Mass daytime kidnapping shocks Iraqis
BAGHDAD, Iraq -- Gunmen dressed in Iraqi police commando uniforms and driving vehicles with Interior Ministry markings rounded up dozens of people inside a government building in the heart of Baghdad on Tuesday and drove off with them in one of t...
BAGHDAD, Iraq -- Gunmen dressed in Iraqi police commando uniforms and driving vehicles with Interior Ministry markings rounded up dozens of people inside a government building in the heart of Baghdad on Tuesday and drove off with them in one of the most brazen mass kidnappings since a wave of sectarian abductions and killings became a feature of the war.
Although some Iraqi officials said as many as 150 people had been taken, the U.S. military command put the total at 55.
Elsewhere, a U.S. airstrike in the restive town of Ramadi killed at least 30 people, including women and children, witnesses said Tuesday.
The aerial attack, which took place late Monday night, brought the number of violent deaths reported in Iraq on Tuesday to at least 91 people, according to military sources and witnesses.
U.S. military officials had no immediate comment on an airstrike in Ramadi. Rather, the military released a statement announcing that American troops in Ramadi killed 11 alleged insurgents in a series of attacks that appeared to be unrelated to any airstrike.
In the Baghdad abductions, witnesses said as many as 50 gunmen arrived at the Ministry of Higher Education compound at midmorning, forced their way past a handful of guards and stormed through a four-story building, herding office workers, visitors and even a delivery boy outside at rifle point. After women were separated, the men were loaded aboard a fleet of more than 30 pickup trucks and two larger trucks, then driven away through heavy traffic toward mainly Shiite neighborhoods on the city's eastern edge, officials and witnesses said.
It was one of the largest mass abductions since the U.S.-led invasion in 2003, startling even by the standards of a nation reeling from sectarian strife, daily bombings and death squads. The last high-profile mass kidnapping occurred in July, when gunmen seized more than 30 people from an Iraqi Olympics Committee meeting. Six were later released, but the fate of the rest is still unknown.
A spokesman for the Interior Ministry, which is responsible for the police, announced on state television several hours after the abductions that orders had been issued for the arrest of several police commanders from the Karada area in eastern Baghdad, the site of the Higher Education Ministry.
That announcement, combined with other details, including accounts by one of a group of about a dozen people released by the kidnappers later on Tuesday, appeared to suggest that the abductions may have been the latest in a series of mass kidnappings carried out by Shiite gangs and death squads operating from inside the Interior Ministry, or with access to its uniforms and vehicles.
Higher Education Minister Abed Thiyab promptly suspended classes at all universities, fearing that more professors or students could be targeted. He told parliament that he had repeatedly asked for more security to protect academic institutions but that his request had not been fulfilled.

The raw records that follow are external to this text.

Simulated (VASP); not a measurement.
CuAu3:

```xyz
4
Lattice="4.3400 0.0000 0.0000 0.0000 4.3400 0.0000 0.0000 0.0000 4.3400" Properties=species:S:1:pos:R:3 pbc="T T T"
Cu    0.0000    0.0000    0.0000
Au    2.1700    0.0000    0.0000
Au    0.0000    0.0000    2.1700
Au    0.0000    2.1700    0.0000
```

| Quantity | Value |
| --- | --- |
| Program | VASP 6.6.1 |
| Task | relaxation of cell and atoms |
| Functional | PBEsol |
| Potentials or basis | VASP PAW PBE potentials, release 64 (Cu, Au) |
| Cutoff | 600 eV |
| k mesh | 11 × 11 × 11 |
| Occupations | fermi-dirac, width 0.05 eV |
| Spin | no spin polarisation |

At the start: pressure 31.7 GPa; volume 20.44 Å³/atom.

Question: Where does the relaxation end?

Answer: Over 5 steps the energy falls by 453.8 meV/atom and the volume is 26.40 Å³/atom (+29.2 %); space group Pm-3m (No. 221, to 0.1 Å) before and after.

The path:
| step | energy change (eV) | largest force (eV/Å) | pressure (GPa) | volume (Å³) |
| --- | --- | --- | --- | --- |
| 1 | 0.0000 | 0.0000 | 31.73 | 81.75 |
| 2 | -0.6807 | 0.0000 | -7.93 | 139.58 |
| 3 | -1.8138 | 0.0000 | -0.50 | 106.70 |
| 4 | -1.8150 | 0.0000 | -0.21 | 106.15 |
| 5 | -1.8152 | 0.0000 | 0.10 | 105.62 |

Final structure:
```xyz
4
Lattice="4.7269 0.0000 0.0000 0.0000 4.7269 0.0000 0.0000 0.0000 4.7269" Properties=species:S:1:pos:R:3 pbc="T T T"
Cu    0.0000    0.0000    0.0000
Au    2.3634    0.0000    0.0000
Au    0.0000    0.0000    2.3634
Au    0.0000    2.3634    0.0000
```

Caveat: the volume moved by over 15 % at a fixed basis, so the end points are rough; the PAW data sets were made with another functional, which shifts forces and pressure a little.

"We strongly condemn this act because it is a savage terrorist action," Thiyab said. "This contradicts the sense of credibility in the new Iraq."
If Tuesday's abductions are traced to groups operating under Interior Ministry cover, they seem certain to add to political tensions in Baghdad.
Recent events in the United States, including the Democrats' midterm election gains last week and the resignation of Defense Secretary Donald Rumsfeld, have intensified U.S. pressure on Prime Minister Nouri Kamal al-Maliki and the alliance of Shiite religious groups he leads to act decisively to improve his government's performance -- in effect, to show that America has an effective partner in the war, and help to counter momentum in Washington for a withdrawal of U.S. troops.
Action against sectarian militias and death squads, particularly those associated with the governing Shiite parties, tops U.S. priorities that have been requested of the Iraqi leader, most recently in a meeting in Baghdad on Monday with the top American military commander in the Middle East, Gen. John Abizaid.
Late Tuesday, al-Maliki, appearing on state television, appeared anxious to establish that he had responded swiftly to the abductions, saying that he had ordered the Defense and Interior ministries to mount an intense search for the people seized.
The 56-year-old prime minister said security sweeps had been responsible for the dozen people released earlier in the day, though that did not immediately tally with an account given by a Shiite ministry official who was among those set free. The official said that he and others in his group had been separated from the main body of those taken from the ministry by their kidnappers after the gunmen quizzed their captives about their identities and occupations. After being driven blindfolded to a rural area in northern Baghdad, the official said, they were abandoned and left to make their own way to safety.
The government's swift response in ordering the arrest of police commanders in the neighborhood where Tuesday's kidnappings occurred was a break with a pattern of inaction bordering on indifference in several earlier mass kidnappings that appeared to have been linked to Shiite death squads.
While concern to show a new resolve to restive critics of the war in Washington probably was a major spur, another was the scale and audaciousness of Tuesday's attack. By seizing such a large number of people from a government building, in the center of the capital in broad daylight, the kidnappers appeared to be sending a message that they could pounce anywhere.